The Defence Secretary said “regimes who do not believe in democracy are watching” the war in Ukraine and could launch attacks on Western states if they think they have “run out of puff”.

In an interview with The Telegraph, he said Britain was “living in more and more dangerous times”, and revealed that Army recruitment had more than doubled last month amid growing fears of a confrontation with Moscow.

Speaking on a trip to Washington this week, where he met Lloyd Austin, his US counterpart, and Antony Blinken, the US Secretary of State, Mr Shapps said the West must be “very, very clear that this is existential… it’s not just about Ukraine”.

He said: “Everyone is watching – the Iranians are looking. Do we just run out of puff, run out of patience and go away? China will be watching in the Indo-Pacific, North Korea will be watching.

“It is vitally important to our own national interests, and definitely to the Western civilised world, that Ukraine is successful in their own country.”
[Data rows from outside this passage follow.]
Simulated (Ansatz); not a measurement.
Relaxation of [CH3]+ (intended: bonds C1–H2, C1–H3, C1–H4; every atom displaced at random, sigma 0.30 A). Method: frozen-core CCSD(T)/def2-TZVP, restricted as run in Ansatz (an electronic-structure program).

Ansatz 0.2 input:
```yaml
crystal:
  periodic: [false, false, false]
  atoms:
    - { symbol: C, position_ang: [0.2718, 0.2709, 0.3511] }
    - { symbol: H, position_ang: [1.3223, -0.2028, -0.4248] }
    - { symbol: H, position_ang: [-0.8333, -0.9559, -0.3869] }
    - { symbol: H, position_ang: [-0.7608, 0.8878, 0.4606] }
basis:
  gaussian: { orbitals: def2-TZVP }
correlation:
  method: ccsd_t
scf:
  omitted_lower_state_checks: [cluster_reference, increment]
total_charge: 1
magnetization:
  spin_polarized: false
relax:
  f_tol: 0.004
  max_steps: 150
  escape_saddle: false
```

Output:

His comments came as the EU agreed a new £46 billion Ukraine package, which the bloc said would provide “long-term, predictable funding” after concern about the future of US support.

Mr Shapps said he would use a meeting of Nato defence ministers next week to urge member states to meet a commitment to spend 2 per cent of GDP on defence, to “make sure that they are contributing to this global safety by making sure that a tyrant can’t win”.

He added: “Regimes who do not believe in democracy are watching, and we need to demonstrate that the democratic path is the path that always wins.”

Gen Sir Patrick Sanders, the head of the British Army, last week called for “preparatory steps” to put the UK on a “war footing”, including an increase in troop numbers, forcing Downing Street to deny that the Government was planning to reintroduce conscription.

Admiral Rob Bauer, one of Nato’s leading officials, said on Jan 18 that the alliance was “preparing for a conflict with Russia”. Three days earlier, Mr Shapps had warned in a speech at Lancaster House in London that the West was “moving from a post-war to a pre-war world”.

The Defence Secretary told The Telegraph the public could “rule out” conscription, but revealed that the Army had seen almost double the number of recruits last month than in the same period last year, as people grew more concerned about national security.

It is understood that 10,800 people signed up last month – more than double the monthly average of 5,300 last year.

The Royal Navy’s basic training facility, HMS Raleigh, has been fully booked for four weeks in succession – the longest time it has been oversubscribed since 2017.

“I’m actually very pleased that since we started raising these issues, including in my Lancaster House speech, people are responding,” said Mr Shapps. “They realise there are a lot of opportunities.”

A defence source added that the UK could be experiencing a “Top Gun effect” from visible activity of the Armed Forces in the Middle East, comparable to the surge in recruitment for the US Navy after the release of the 1986 film.

On Thursday, Mr Austin, the US defence secretary, echoed the concerns about Western security, warning of a “dangerous moment” for the world.

Mr Austin said the US had chosen a “multi-layered” response to a drone strike in which three American troops were killed on Sunday. He said it was designed to encourage Iran to rein in proxy groups in the Middle East, which have attacked US forces more than 160 times since October.

The strikes are expected to target Iranian personnel and proxy groups operating in Iraq and Syria over the coming days.

Mr Shapps said the UK was not planning to join the strikes, cautioning against a “wider regional conflict”, but called on Iran to “show leadership over these Iranian-backed militias in Syria and Iraq”.

The Defence Secretary said the UK would continue to work with the US guarding against Houthi attacks in the Red Sea because “freedom of navigation has to reign supreme”.

However, he played down speculation that the UK could soon deploy an aircraft carrier to the Red Sea, saying that “there’s certainly nothing imminent or immediate” planned.

“We’ve had a destroyer defending merchant shipping herself, and we’ve had Typhoon aircraft carrying out actions against the Houthis,” he said. “We don’t actually need a carrier there.”

Mr Shapps’s concerns about the threat from Iran and China come after Lord Cameron, the Foreign Secretary, said Iran posed an “unacceptable threat to the UK’s security” and had tried to kill 15 British nationals or UK-linked individuals in the past two years.

Ken McCallum, the head of MI5, has warned that Chinese hackers are routinely targeting UK infrastructure in an attempt to wreak havoc on the National Grid, water supply and transport hubs.